If you are like me you are wishing that the senate and house would hurry up and get the American Recovery and Reinvestment Act (ARRA) passed.  The reason I’m eager to see the bill get passed is that it keeps changing, and I’d like to get to the final version so I can at least guess how this bill will affect real estate.  Most recently I heard that there were senators who were fighting to get that $15,000 credit for home buyers taken out of the plan.  Well, that is NOT a good thing from my point of view.  So we wait, wonder and worry.  The $15,000 credit seems like a very positive part of the bill: 

The National Association of Home Builders (NAHB), the organization applauded Senate passage of economic stimulus legislation.

“The enhanced $15,000 tax credit offers a powerful incentive for home buyers to get off the sidelines and represents the best opportunity for economic recovery,” said NAHB Chairman Joe Robson, a home builder from Tulsa, Okla. “Congress must make sure that the full $15,000 tax credit remains in the final stimulus plan.”

The bipartisan amendment to the stimulus package, offered by Sens. Johnny Isakson (R-Ga.) and Joe Lieberman (D-Conn.) and approved by unanimous voice vote, would create a $15,000 home buyer tax credit available to all purchasers of a principle residence for one year after its date of enactment. The tax credit would not have to be repaid and buyers could claim it against their 2008 and/or 2009 tax returns.

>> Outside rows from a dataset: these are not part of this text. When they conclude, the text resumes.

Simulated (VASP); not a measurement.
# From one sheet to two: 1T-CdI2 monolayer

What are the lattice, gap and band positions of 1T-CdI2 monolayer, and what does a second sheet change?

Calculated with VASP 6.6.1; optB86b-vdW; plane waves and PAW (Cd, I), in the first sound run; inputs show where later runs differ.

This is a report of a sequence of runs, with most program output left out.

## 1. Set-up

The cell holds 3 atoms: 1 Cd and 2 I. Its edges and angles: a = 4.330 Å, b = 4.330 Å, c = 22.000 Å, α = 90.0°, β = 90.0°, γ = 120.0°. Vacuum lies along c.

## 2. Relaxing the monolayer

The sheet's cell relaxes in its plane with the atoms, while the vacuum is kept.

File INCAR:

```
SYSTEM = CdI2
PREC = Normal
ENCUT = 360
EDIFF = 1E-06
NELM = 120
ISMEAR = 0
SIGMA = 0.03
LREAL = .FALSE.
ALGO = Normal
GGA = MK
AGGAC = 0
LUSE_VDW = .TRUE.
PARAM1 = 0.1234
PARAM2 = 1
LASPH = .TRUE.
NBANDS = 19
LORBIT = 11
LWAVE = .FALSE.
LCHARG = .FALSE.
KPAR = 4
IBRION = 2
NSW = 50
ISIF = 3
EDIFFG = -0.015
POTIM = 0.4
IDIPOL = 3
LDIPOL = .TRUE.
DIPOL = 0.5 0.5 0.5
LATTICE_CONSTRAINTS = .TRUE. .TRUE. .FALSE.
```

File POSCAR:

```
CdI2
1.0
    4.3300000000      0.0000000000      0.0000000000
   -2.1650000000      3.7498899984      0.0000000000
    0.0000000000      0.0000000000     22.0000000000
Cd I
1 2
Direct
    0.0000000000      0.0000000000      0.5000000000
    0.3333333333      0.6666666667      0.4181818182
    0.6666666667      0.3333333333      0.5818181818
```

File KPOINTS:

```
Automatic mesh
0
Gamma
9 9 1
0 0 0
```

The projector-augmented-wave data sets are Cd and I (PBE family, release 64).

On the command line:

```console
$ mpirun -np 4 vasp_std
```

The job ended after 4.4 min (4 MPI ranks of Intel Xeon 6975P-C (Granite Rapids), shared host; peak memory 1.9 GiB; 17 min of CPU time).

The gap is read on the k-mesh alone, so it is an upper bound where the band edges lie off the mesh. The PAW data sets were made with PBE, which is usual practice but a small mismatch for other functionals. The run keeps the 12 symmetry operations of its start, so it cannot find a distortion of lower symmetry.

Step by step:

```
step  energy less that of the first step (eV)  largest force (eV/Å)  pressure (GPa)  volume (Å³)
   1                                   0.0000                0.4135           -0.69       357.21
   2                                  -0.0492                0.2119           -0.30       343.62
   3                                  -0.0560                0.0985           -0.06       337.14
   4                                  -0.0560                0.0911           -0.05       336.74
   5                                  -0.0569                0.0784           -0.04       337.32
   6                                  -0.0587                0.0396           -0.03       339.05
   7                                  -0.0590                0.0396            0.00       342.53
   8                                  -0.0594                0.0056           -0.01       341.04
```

The $15,000 home buyer tax credit would replace and sunset a much narrower tax credit that was enacted last year. Available only to first-time home buyers, the current $7,500 tax credit works like an interest-free loan that must be repaid over a 15-year period. It is set to expire on July 1.  (excerpt from Lowes article)

 We need to increase the demand for housing, since the housing market is a big component of the economic crisis we are facing.  I’ve contacted my representatives, and suggest you contact yours.  It is possible to do more than simply wait it out. 

On the FSP (Financial Stability Plan), when I listened to the media pundits later, after having heard Tim Geithner present the plan for myself, I was wondering if they were listening to someone else, and heard a completely different plan.  Don’t you just hate that, when the corporate media begins to put a spin on what someone said, changing it and turning it into something else?  It just amazes me.  That’s the problem with allowing our media to be bought up by big corporations.  It gets harder and harder to find news that is not biased toward corporate opinion when we no longer have independent news journalists.  Tim Geithner presented a comprehensive and ambitious plan, and the media acted as if he hadn’t presented any plan at all.  I find myself going to The Huffington Post  and other alternative news sources to counteract the corporate owned media. 

On another note, I’ve added a link to another real estate blog, and intend to add others.  The first one I’ve added is to “The Foreclosure News Blog.”  In this day of increased foreclosures I decided this would be a good blog to have on the blogroll.  I’ll be reading other real estate blogs, and maybe some financial blogs, and if I like them, I’ll add them here.